The Path to Enlightenment: Muslims, Brothers, Jews
During a recent visit to Paris, I had a remarkable encounter that affirmed my faith in humanity. At a dinner party hosted by dear friends Annie Cohen-Solal and Marc Mézard, my wife and I met two extraordinary octogenarians whom Le Monde calls “les jumeaux de l’Islam,” the twins of Islam.)
Adel Rifaat and Bahgat Elnadi met as young Marxists in Cairo in 1955 and became inseparable during the five years they spent in various prison camps set up by Nasser between 1959 and 1964. In 1966, they were exiled to France and took up studies in Paris, where they solidified their inviolable intellectual partnership by earning a doctorate with a joint dissertation in political science. By that time, they had already published three books together under their nom de plume, Mahmoud Hussein. They have since gone on to write seven more books, working together nearly every day. So wedded are they that when one of them received an offer to work as chief of staff for former UNESCO secretary-general, Amadou Mahtar M’Bow, the condition of acceptance was that the job be split so that both Rifaat and Elnadi could continue to work together.
It is sad that in today’s world one still needs to make the point, especially in the Jewish community, which has its own penchant for Islamophobia. But Adel and Bahgat refute the canard that there are no moderate Muslims around. Let it be stated clearly; they are not Zionists. Over the course of their career, they have fiercely criticized Israel, regarding it as an outpost of imperialism in the Middle East. At the same time, they have engaged in dialogue with Jews and Israelis, including renowned historian Saul Friedlander, with whom they aired their differences and explored possible paths of reconciliation in a 1974 book “Arabs & Israelis: A Dialogue.”

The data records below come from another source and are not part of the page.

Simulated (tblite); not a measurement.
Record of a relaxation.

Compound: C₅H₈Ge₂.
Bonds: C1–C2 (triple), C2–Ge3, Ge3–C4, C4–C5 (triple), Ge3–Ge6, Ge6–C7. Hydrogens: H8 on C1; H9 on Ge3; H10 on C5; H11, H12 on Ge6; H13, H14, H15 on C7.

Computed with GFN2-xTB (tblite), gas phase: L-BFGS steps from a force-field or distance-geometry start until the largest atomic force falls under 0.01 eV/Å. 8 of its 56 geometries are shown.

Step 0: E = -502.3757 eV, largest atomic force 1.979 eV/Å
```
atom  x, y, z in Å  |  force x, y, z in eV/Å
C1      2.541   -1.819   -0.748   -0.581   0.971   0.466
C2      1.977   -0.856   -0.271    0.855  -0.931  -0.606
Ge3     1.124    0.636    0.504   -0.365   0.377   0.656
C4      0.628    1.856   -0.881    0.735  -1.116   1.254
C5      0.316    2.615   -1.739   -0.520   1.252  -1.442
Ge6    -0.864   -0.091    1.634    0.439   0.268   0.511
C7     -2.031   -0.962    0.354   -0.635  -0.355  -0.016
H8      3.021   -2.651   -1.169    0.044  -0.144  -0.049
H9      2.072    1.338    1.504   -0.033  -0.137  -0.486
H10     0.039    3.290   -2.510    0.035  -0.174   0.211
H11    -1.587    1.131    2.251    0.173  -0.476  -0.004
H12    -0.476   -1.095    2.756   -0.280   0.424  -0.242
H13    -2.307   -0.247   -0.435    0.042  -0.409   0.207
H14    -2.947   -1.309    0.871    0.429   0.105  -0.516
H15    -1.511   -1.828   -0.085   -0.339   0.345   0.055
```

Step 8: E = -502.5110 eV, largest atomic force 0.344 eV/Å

Indeed, dialogue is a central theme in their life work. They seek dialogue among peoples of differing faiths, generations and perspectives. Dialogue also occupies a central place in their main life project of explicating Islam. In “Understanding the Qur’an Today” (sadly, one of the few book of theirs to be published in English), they demonstrate that while Islamic theology holds that God transcends time, the word of God is heard, understood and acted on by human actors within time. This idea sounds familiar. It reminds us of the rabbinic principle that “the Torah speaks in the language of man” (Sifre, Numbers 112), as well as the more recent American idea of “a living Constitution.” In all three cases, the foundational text is not a static, unbending document, but rather one that comes to life through interpretation. In this way, readers of canonical texts render them relevant to their time.
This principle of interpretive dynamism is a saving grace of organized religion, guarding it against a brittle and dangerous fundamentalism against which Mahmoud Hussein takes aim. The two authors recognize that the current era is decidedly not a golden age for Islam. But they refuse to sit idly by and accept the triumph of malevolent forces over enlightenment strains within the tradition. One of their latest books is a withering critique of ISIS in French, “Les Musulmans au défi de Daech” (2016). The burden of their effort there is to reject the path of ISIS by reclaiming those past thinkers who grasped that “the best way to defend Islam was not by keeping it frozen in time, but by reforming it to better reflect the rapidly changing world.”
The Mahmoud Hussein pair seek to recover the humanist strains of Islam that animated it in its most glorious historical moments — and which can help change the world for the better. This brings us to a curious and final irony. Adel Rifaat was born in Cairo in 1938 as Eddy Levy. His younger brother was Benny Levy, who left Cairo in 1956 and became one of the most renowned intellectuals and activists of the ’68 generation in Paris. A devout Maoist, Benny Levy would serve as secretary and intellectual partner to Jean-Paul Sartre, whom he assisted intellectually, when the philosopher became blind during the last years of his life. The Levy brothers, products of a secular bourgeois Jewish family in Cairo, both made their way to versions of Marxism. But from that point, the two had a fascinating divergence of paths. Eddy Levy converted to Islam at age 18, initially to marry a young Muslim Cairene, but over time embracing his distinctive form of cultural Islam as an all-consuming way of life. Meanwhile, his younger brother Benny began to explore his dormant Judaism while working with Jean-Paul Sartre in the 1970s; his later encounter with Emanuel Levinas in 1978 was formative. Thereafter he became an observant Jew and moved to Israel in 1995, where he established a center for the study of Levinas’ ideas, learned Torah, and wrote on Jewish thought. He died prematurely at 58 fifteen years ago on Sukkot.
The two Levy brothers, who remained in touch between Paris and Jerusalem, shared a deep practical and philosophical commitment to dialogue. Dialogue was one of the central ideals in Levinas’ ethical system that Benny Levy sought to explicate and refine in Jerusalem. And dialogue has been an animating theme in the life-work of another set of brothers, Adel Rifaat and Bahgat Elnadi, who together embody and promote the kind of Muslim humanism that all of us have a vested interest in supporting.
David N. Myers teaches Jewish history at UCLA in Los Angeles and is the author most recently of “The Stakes of History” (Yale, 2018).